Steven Ford turned to Carter’s children after reading the eulogy and told them: “God did a good thing when he made your dad.”

All eyes were on Trump

But not even death can quell political ill will. And state funerals are a Washington ritual that offers a final chance to settle old scores and to write the history of a presidential administration. Carter’s former domestic policy chief Stuart Eizenstat delivered a gem that applies to each of the former presidents — and Biden especially. “The test of American presidents is not the number of years they serve, but the duration of their accomplishments.”

Carter was a one-term president, but his achievements — including the Camp David Middle East peace accord and early embrace of environmentalism — have been lauded since his death as presidency that was often mocked gets a reassessment.

Given Trump’s impending inauguration and his legacy of trashing presidential norms, public courtesies and constitutional guardrails, the funeral honoring Carter, who was renowned for supporting global democracy and piety, was always going to take on an allegorical dimension.

Jabs at Trump were less overt than those aimed toward him at former Arizona Sen. John McCain’s funeral in 2018. But they were still unmistakable.

Ted Mondale, the son of Carter’s late Vice President Walter Mondale, read a remembrance prepared by his father that recalled how he and Carter had together tried to sum up their presidency in their final days in office and came up with: “We told the truth. We obeyed the law. We kept the peace.”

It would be hard to apply two-thirds of that epigram to Trump after his first term. As Mondale praised Carter for his early recognition of global warming, a force that is fueling murderous fires in Los Angeles, Trump, a climate change denier, stared at his order of service as he sat beside future first lady Melania Trump.

A state funeral is a gathering of the Washington clans, a convocation of the very establishment that Trump has pledged to destroy in his second term. Carter was not a clubbable man and his self-conscious piety was sometimes an irritant for his successors. He was the uneasiest member of the ex-president’s club apart from Trump.

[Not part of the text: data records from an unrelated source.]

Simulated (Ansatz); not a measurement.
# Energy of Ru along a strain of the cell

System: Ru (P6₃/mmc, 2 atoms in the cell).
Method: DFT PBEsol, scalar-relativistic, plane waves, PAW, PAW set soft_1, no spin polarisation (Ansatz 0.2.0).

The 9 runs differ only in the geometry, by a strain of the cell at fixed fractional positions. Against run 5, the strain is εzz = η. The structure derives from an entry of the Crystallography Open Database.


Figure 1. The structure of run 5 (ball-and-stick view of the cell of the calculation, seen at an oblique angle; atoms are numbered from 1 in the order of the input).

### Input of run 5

But in death, he has become an avatar for the values that many of Trump’s critics see as under threat as his new term dawns.

The living president who was closest to Carter was Biden, who endorsed his 1976 presidential run as a young senator and who has delivered veiled rebukes to Trump in his last weeks in power. Given Biden’s antipathy to his predecessor and successor, it was hard not to see deliberate criticism in his eulogy.

“We have an obligation to give hate no safe harbor. And to stand up to what my dad used to say is the greatest sin of all, the abuse of power,” Biden said. “We’re all fallible. But it’s about asking ourselves, are we striving to do things, the right things? What value – what are the values that animate our spirit? Do we operate from fear or hope? Ego or generosity? Do we show grace?”

State funerals highlight the aging of public figures with whom the country lived when they were more youthful, poignantly marking time in America’s story.

The pain of mortality was etched across the face of Amy Carter, now in middle age but whom older Americans remember as a carefree schoolgirl growing up in the White House.

And in one of the most moving moments of a ceremony embroidered from the country’s often painful national fable, the Rev. Andrew Young, who was with Martin Luther King Jr. when he was assassinated, sat beside Carter’s casket. He recalled how the ex-president began his century of life growing up in a mostly Black area of rural Georgia and had been a courageous advocate for racial equality in his home state and in the White House.

Young, Carter’s former ambassador to the United Nations, read from scripture to end a service that must have been especially poignant for the former presidents, who, in a macabre sense, were getting a preview of their own funerals.

The achievements, regrets, thwarted ambitions and acrimonies that still resonate in that presidential pew won’t count for much at the end. Sooner or later, each of them will end up in the nave, just like Carter, in a casket draped in the American flag.